Implementing ML-based safety stock forecasting can eliminate the emotional factor of inventory management, reduce the level of manual fine-tuning, and optimize safety stock levels for seasonality, upcoming holidays, and sales promotions. By factoring in thousands of variables and learning from historical data, the machine learning model better accounts for the uncertainties and fluctuations of customer demand. It predicts demand more accurately than human experts or statistical tools and thus, recommends the optimal amount of safety stock to improve turnover. Depending on the inventory policy in effect, machine learning can bring up to 20%-decrease in safety stock levels for fast-moving items while keeping high levels of on-shelf availability.
For retailers, every extra percent of operational efficiency - be it turnover, on-shelf availability, or write-offs - adds up to create a considerable competitive advantage over industry rivals. Combine the effect of applying machine learning to improve KPIs of core business processes, and the value of machine learning cannot be overestimated.

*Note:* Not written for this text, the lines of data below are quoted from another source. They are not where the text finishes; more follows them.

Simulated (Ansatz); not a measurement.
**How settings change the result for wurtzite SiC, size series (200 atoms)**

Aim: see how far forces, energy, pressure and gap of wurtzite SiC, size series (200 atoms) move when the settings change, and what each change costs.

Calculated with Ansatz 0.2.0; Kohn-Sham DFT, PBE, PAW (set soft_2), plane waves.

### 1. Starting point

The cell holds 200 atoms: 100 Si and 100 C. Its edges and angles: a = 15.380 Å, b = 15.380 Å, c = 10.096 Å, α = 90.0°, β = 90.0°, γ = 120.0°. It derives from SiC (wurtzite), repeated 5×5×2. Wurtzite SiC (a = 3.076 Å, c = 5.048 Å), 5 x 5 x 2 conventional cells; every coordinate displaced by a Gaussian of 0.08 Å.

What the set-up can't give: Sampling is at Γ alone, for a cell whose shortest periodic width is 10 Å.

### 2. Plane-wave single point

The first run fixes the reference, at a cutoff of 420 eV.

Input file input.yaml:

Business metrics above all

While statistical metrics - be it precision and recall for classification tasks or mean and weighted percentage error in regression analysis - are essential to track the performance of a machine learning model, they are insufficient to measure business effects. What cannot be measured, cannot be managed. Since generalized statistical metrics are not suited to the task, business metrics should be added to the equation. Retail business runs on turnover and on-shelf availability, customer loyalty, and store traffic - not abstract statistical metrics. To assess the value machine learning brings, statistical metrics should be aligned with business ones.

What metrics to choose depends on business needs and priorities. Facing overstock, retailers may optimize for the number of write-offs or costs of markdowns. If routinely running low on items is an issue, grocers may consider optimizing for lost sales or cases of out-of-stock. If sustainability is a number-one priority, retailers can minimize food wastage. Machine learning allows optimizing a chosen metric without negatively affecting other business parameters.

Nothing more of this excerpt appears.